The blast-radius formula

Blast radius is scope times lifetime. Most of the conversation focuses on scope. The bigger lever is usually lifetime.

You can write the formula for blast radius on a napkin: it's the scope of a credential multiplied by its lifetime. Two variables. Everything else — rotation discipline, vault hygiene, audit completeness — falls out of these two.

What's surprising is which one the industry has spent its breath on.

The scope conversation

Most authorization conversations are about scope. RBAC, ABAC, policy languages, attribute-based decisions. The literature is decades deep: Sandhu et al. 1996 on task-based authorization, NIST's RBAC standardization, Google's Zanzibar paper on relationship-based access.

These are real and they matter, but they have a property that makes them hard: they're authored. Someone has to write the rules. Someone has to keep them current. Someone has to imagine the bad case in advance.

When an agent picks its own tools at runtime, "imagine the bad case in advance" stops being a viable practice. You can't pre-author for an agent that hasn't decided what it's doing yet.

The lifetime conversation

Lifetime is different. Lifetime is a number. You change a 7d TTL to a 5m TTL and the math changes immediately — by a factor of 2000.
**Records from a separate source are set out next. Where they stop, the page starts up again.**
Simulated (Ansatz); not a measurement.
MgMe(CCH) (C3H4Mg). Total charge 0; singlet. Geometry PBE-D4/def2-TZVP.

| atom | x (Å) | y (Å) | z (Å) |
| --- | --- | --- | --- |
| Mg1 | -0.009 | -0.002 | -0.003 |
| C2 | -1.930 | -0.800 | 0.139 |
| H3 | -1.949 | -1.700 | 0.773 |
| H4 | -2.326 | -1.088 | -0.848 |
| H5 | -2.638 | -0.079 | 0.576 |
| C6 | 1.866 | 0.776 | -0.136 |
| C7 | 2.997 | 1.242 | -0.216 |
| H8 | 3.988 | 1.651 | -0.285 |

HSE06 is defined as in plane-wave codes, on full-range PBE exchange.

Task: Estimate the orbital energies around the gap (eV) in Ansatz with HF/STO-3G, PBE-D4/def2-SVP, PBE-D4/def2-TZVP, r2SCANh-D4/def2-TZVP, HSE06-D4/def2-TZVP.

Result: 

That same change requires zero new policy work, zero new attribute graph, zero new auditor education. It's a knob.

And it's the highest-leverage knob in the system. A wide scope held for 5 minutes is almost always less dangerous than a narrow scope held for a week. A leak from a 5-minute token expires before anyone notices. A leak from a 7-day token is a real bad day, regardless of how narrow the scope was.

Why scope still gets the attention

Two reasons.

First, scope is intellectually interesting. There's a whole field of access-control academia about it. There are conferences. Lifetime is just an integer, and integers don't generate research papers.

Second, scope is what auditors ask about. They want to see the access matrix. They want to see who has access to what. Lifetime is implicit in the answer — for how long? — but it's not what shows up in the headline.

The result is that organizations invest enormous effort in scope minimization while leaving lifetime at default. Which means the formula stays large.

Receipts from the field

A few public datapoints worth keeping in mind:

  • GitHub published their new token formats in 2021 specifically to make leak detection faster and to push everyone toward short-lived equivalents.
  • AWS STS exists precisely because the right answer for cross-account access is short-lived role assumption, not long-lived keys. The STS documentation treats session tokens as the default; long-term keys are increasingly second-class.
  • The Verizon Data Breach Investigations Report has, for several years running, listed "use of stolen credentials" as the most common initial-access vector. The credentials in those incidents are nearly always long-lived.

The trend across all three: the industry has been quietly moving toward shorter lifetimes for a decade. The agent shift just accelerates it.

The two-knob recommendation

If you're auditing your own posture this quarter, run the formula.

For every class of credential in your environment, write down the scope (rows in the access matrix) and the lifetime (default TTL or rotation cadence). Multiply.

The numbers will tell you where to spend.

For most teams I've seen, the answer is: scope is roughly defensible; lifetime is multiple orders of magnitude too generous. That's the lever.